Search Engine Optimization (SEO) should, ideally, be applied to all online marketing and PR initiatives. It is in the interest of search engines to deliver relevant, useful content to users and it is in the interest of PR pros to publish content that answers consumer and media demand. In a world where every company is a media company it is not a choice to take this approach; instead it is the future of our industry.
SEO is a win-win situation for companies and search engines, which is why (along with for advertising purposes) the engines open-source search data. Companies can either use the data to answer consumer and media demand or competitors will, it is as simple as that.
Even with the proliferation of social, search demand holds steady: with ComScore reporting more than 16.7 billion explicit core searches conducted in June. And with 100% of journalists responding to the Cision and GW University study using Google, no PR pro can ignore search.
The news for PR also keeps getting better: SEO as a stand-alone tactic is dying a slow death. Why? Because it is no longer just the domain of SEOs: all communications professionals need to be fluent in optimization, what makes up a technically friendly website and how to effectively market web content in a way that reaches and gets passed on by users while concurrently improving search performance. The two tactics do not happen in isolation.

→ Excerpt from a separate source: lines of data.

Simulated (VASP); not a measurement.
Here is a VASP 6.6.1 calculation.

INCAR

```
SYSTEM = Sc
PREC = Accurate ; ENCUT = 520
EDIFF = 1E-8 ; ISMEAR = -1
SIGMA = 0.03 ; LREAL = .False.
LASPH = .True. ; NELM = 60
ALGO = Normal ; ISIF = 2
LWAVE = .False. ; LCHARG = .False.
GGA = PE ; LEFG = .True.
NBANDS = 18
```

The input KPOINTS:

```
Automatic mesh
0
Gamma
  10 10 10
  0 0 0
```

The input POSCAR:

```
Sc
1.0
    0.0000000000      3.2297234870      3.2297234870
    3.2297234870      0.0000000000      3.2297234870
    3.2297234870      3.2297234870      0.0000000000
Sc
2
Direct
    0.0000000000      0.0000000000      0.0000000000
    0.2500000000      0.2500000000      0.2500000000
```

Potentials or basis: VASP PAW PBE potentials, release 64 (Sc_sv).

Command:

Marketers of the future simply won’t hire those not skilled in these areas, and it already makes little sense for a company to hire a consultancy or team member on the wrong side of the digital divide.
Digitally savvy public relations and social media professionals already understand how to flesh out and follow an SEO strategy. However many are not quite there yet. So today we wanted to share some basic steps to get started with integrating SEO with PR.
1. Develop a customer / media-centric keyword glossary
Start by fleshing out a list of keywords that are pain-point oriented to customers and media. But ensure that these keywords are not just terms you think are important, but are terms that have search demand behind them. Free tools like the Google AdWords keyword tool or paid tools like SEM Rush provide the data necessary to help you make decisions when creating the glossary.
Be sure to group your glossary into relevant categories to provide greater ease of use, and begin to matrix out web assets that are already optimized for each keyphrase. This way, you not only have a guide for how you should title new content, but you have a record of how to reference existing assets.
After the glossary is created and approved, you’ll need to do two things. The first is to socialize the glossary to your team members and existing marketing partners and ensure its use is enforced as part of content creation processes. The second is to consider the glossary a living, breathing document you add to over time as consumer and media demand is in a constant state of flux.
The benefit of this actually goes beyond search rankings and traffic: by creating content following a keyword glossary that is research-based, you’ll always be creating content that is of interest to your target. One of the more powerful ways interest is expressed in our world is simple: search demand.
2. Conduct a technical (code-level) SEO audit of your client / company website
Today’s PR teams must be literate in modern web languages, able to analyze / make recommendations to a content management system and understand web usability. Without having an optimized home base on the web (in the form of a company website or blog) any signal you are generating that a search engine might want to reward you for could be accomplishing nothing.
We have seen examples where just a few tweaks to a CMS or removal of a few lines of code (for example, if the search engines are blocked from accessing a significant portion of a site via a poorly-coded Robots.txt file) have caused significant improvements to natural search traffic.
The point is not to create self-imposed roadblocks to success. If your team is unable to assess websites or blogs from a code-level standpoint and make recommendations, it’s time to either train your team, hire someone new or get help. Technical roadblocks should not be barriers to success at this point in your marketing.
3. Actually optimize your content: for users first, then search engines
This sounds obvious, but we’ll say it anyway: actually optimize your content. A lot of PR pros and marketers only go as far as talking about optimization but don’t actually follow-through with it. It is a fundamental shift for most communications professionals to think of how their content will be found from an inbound perspective as they’ve focused on outbound for so long. But flipping your team’s mindset from outbound to inbound is critical to scale SEO results.
The key part of optimization is to understand it is not simply to create content for search engine spiders. Rather, it is to improve the usability of content for users first, then also be findable by search engines for terms that matter. At the end of the day, optimization is still people-driven as search demand is driven by humans, not robots.
Other items you’ll need to consider as part of an SEO process are creating a measurement process to show improvements and make data-driven decisions, as well as integration with other online marketing tactics like social media. But evolving your communications processes to play to a web-friendly world is something you can approach iteratively. Don’t feel overwhelmed or that you need to do everything right now. Start by nailing down the basics and then incorporate into a more holistic digital marketing process as you get comfortable.